Would it generally be faster to read from a table where there are no varchar or other variable length data stored? In MySQL, this is faster because it can calculate exactly where a row will be stored on the disk.
This question is not meaningful in the context of SQLite as it supports only a single TEXT
field type. The distinction of "fixed-width" vs. "variable-length" doesn't exist here.
While SQLite will let you define a field as having a certain type, all this does is (at most) set that field's preference for the type to use when storing ambiguous data (e.g., whether "3" will be stored as INTEGER, REAL, or TEXT). You can still store any kind of data in any SQLite field regardless of its type.
Specifically relating to CHAR vs. VARCHAR, http://www.sqlite.org/datatype3.html tells us:
If the declared type of the column contains any of the strings "CHAR", "CLOB", or "TEXT" then that column has TEXT affinity. Notice that the type VARCHAR contains the string "CHAR" and is thus assigned TEXT affinity.
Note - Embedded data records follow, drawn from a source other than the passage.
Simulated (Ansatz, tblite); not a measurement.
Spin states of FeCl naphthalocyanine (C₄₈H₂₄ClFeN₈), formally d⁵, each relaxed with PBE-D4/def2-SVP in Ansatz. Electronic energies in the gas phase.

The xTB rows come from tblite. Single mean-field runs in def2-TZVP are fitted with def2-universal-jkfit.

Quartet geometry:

Since SQLite uses variable-length records only, I would guess they did not implement fix-width lookup optimization when rows happen to have the same length.
And as Dave pointed out, one can still store text in INT fields. Since SQLite never truncates data, this means SQLite permits seemingly fixed width column like INT to store variable-length data too. So it is impossible to implement fixed-width lookup optimization.